CAIRO: Since sinking its first oil well in Egypt’s Western Desert in 1994, Houston’s Apache Corp. has locked up exploration rights for nearly 10 million acres and become the largest US investor in the country — a corporate symbol of America’s stake in Egypt’s success.
Last week, amid what company executives said was uncertainty about the country and a shareholder call to “validate” its presence there, Apache announced it would sell a third of its Egyptian operation to China’s Sinopec and invest the $3.1bn payment elsewhere.
The sale, Apache said, was part of a broader shuffling of its business, not solely a decision to divest from Egypt, where it will continue to manage the joint venture with Sinopec and maintain a 9,000 person workforce.
But it’s also a sign of the difficulties ahead as Egypt tries to heal its deeply divided society, a process considered critical to US interests in the region. Facing a collapse of new foreign investment, growing debt and a multitude of economic constraints, the decisions made by companies like Apache in coming months could prove critical to whether the existing military government or any successor is able to improve conditions, generate jobs — and succeed where ousted president Mohammed Mursi failed.
Business officials acknowledge it will be difficult to undo the damage of the past year’s turmoil, and revive the country’s ability to grow on its own. According to the latest World Bank data, foreign firms globally were investing about $11bn a year into Egypt as of 2007. But in 2011, they took $500 million out of the country.

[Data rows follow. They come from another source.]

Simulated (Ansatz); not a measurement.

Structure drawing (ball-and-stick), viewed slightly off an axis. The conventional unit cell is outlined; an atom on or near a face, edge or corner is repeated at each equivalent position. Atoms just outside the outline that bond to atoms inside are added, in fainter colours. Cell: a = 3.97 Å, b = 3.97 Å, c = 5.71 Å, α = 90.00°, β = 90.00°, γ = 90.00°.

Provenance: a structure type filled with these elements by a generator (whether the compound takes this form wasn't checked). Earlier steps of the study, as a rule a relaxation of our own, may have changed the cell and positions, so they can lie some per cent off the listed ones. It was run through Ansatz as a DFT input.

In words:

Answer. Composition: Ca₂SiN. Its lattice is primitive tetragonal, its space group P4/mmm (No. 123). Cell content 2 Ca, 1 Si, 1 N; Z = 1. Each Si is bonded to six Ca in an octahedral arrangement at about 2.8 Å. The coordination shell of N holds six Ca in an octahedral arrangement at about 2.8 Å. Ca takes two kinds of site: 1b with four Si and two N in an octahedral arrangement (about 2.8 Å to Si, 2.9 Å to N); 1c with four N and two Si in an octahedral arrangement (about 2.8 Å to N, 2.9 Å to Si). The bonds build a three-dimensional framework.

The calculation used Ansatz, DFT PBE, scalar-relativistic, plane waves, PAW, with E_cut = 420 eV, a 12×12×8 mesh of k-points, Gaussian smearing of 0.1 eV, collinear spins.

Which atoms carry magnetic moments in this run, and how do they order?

“Anybody looking at Egypt now is saying wait and let’s see what happens and that is completely understandable,” said Hisham Fahmy, head of the American Chamber of Commerce in Egypt. “It is going to take a bit more work.” The Apache sale does not necessarily augur an exodus of other US firms from Egypt.
Chevron did recently announce the sale of its network of gasoline and fuel stations in the country. But Fahmy said that other large US investors — firms like General Motors, Proctor & Gamble and Microsoft — said in recent meetings that despite the country’s troubles they had no plans to scale back.
U.S. government statistics indicate an economic relationship in limbo. According to Bureau of Economic Analysis data, US companies have continued through two years of political and economic turbulence — from the popular uprising that led longtime president Hosni Mubarak to leave office through Mursi’s ouster — to keep local earnings there, whether to reinvest or because of US or Egyptian tax laws.
The total value of private US holdings in Egypt actually rose over the past two years, from $14bn to more than $17bn. But the increase was more than accounted for by the locally generated earnings from existing investments, and concentrated in the oil and gas sector.
Elsewhere in the Egyptian economy — in the manufacturing, chemical, technology and other industries the country is hoping desperately to expand to generate jobs and growth — money has been trickling away. Major international banks and investment firms, have been quizzing local executives about whether the country is a safe place to invest, or one where security conditions and economic policies will remain erratic.
Hard currency has become so scarce the Egyptian central bank auctioned dollars and other major currencies this week so import firms could pay for staple goods like milk and wheat.
Since Mubarak’s fall from power, Egyptian judges have invalidated prior sales of some state owned assets going back as far as 15 years on the grounds that they were sold too cheaply in deals that proved the corruption of the prior regime. The government is supposed to again take over those companies. While the investors are supposed to get their money back, the rulings have been a blow to any image of Egypt as a predictable place to do business.
There is a strong nationalistic streak in Egyptian economic debate, stemming from the epoch when military leader Gamal Abdel Nasser nationalised much of the economy. Apache Corp executives did not explicitly raise that risk in announcing the sale. But in a recent call with analysts chief executive G Steven Farris acknowledged the pressure from stockholders to justify a continued stake in Egypt.